It would be bad enough for the minority government if today's EKOS poll only confirmed its failure to thrive in voting intentions. At the national level, the Conservative score of 36 per cent basically mirrors the results of the last election.
That's despite the fact that the Prime Minister has had the stage almost exclusively to himself all summer and that he has been pounding away at new policy announcements since the return of Parliament.
It's also despite the fact that the Liberals are still leaderless and that their campaign, according to the same poll, has failed to engage one in two voters and to produce a popular front-runner.
On that particular score, the poll results are at best a mixed bag. The Liberals may be having a four-way race to the top but for the Canadian public, their campaign is primarily a two-way contest between Bob Rae and Michael Ignatieff, with Gerard Kennedy and Stéphane Dion making up a somewhat distant second tier.
And while Rae emerges as the favourite for Liberal leader, it is Ignatieff whom poll respondents find more likely to bring the Liberals to victory in an election. Those contradictory findings could be a sign that when respondents of all political persuasions select their preferred choice, they sometimes do so on the basis of their own partisan interest, by looking for the leader least likely, at least in their minds, to do their own party damage, rather than with an eye to the best chances of the Liberals.

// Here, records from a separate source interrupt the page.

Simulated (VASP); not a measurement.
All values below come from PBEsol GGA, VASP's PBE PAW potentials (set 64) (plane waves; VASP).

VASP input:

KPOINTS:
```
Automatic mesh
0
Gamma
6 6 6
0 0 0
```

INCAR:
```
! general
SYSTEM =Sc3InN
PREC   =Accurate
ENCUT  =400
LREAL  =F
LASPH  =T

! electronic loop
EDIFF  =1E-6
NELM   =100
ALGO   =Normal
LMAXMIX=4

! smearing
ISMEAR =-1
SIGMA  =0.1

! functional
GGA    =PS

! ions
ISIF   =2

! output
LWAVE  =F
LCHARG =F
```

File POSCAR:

But if the Liberals, based on the tepid public response to their leadership campaign, are not holding the Conservatives back, then it follows that the government is failing to build efficiently on its gains from the last election through its own actions or lack of them.
Indeed, even with the same score as last January, the Conservatives are probably further from their goal of a majority than they were on the morning after the last election, and certainly more removed from it than at the peak of their honeymoon last spring.
In Quebec, the bottom is falling out from under Harper. His party has now dropped to third place, well behind the Bloc Québécois (44 per cent) and four points behind the Liberals (21 per cent).
With their support at 17 per cent, the Tories would be hard-pressed to get their 10 Quebec MPs re-elected, let alone win new seats. Their current standing is a full eight points below their score in the last election.
Quebec is also the only province where a solid majority feels that the government is not moving in the right direction, another sign that the Conservative audience in the province is slipping away quickly.
As bad as they are, these numbers cannot be news to the government. Tory strategists are no less addicted to focus groups and public opinion surveys than their predecessors in power.
In fact, it could well be that some Harper strategists have already given up on Quebec. How else to explain the spate of policy announcements and pronouncements of the past few weeks? If the government had wanted to run its prospects down in Quebec, it could hardly have achieved its purpose more quickly than by insisting on its plan to do away with the long-gun registry on the heels of a deadly shootout at Dawson College in Montreal, the abandonment this week of any pretence that climate change is a federal priority, the elimination of a variety of initiatives such as the court challenges and the literacy programs that have long stricken chords in Quebec and the recent musings about a defence of religions act.
Nor is there any sense that those measures — even as they echo negatively in Quebec — resonate loudly outside the core Conservative base elsewhere in Central Canada.
On the contrary, even as the minority government is bombing its own Quebec beachhead, it is also failing to make up for the ground it sacrifices in that province with gains in Ontario. And that, no matter how you look at it, makes Harper's current approach a self-defeating strategy.
Not to mention the small fact that Ontario is increasingly viewing Harper's poor excuse for an environmental policy as an attack on Ontario's finances while allowing his Alberta friends in the oil patch to profit by not forcing them to clean up their environmental cesspool.
Among the provinces, Alberta emitted the most greenhouse gas, at 109.5 million tonnes, followed by Ontario at 77.3 million tonnes.
But that Harper's protecting his oil pals shouldn't come as any surprise, Steve told everyone his plan when he came up with the Alberta firewall as leader of the NCC...
Only Alberta matters in Steve's government.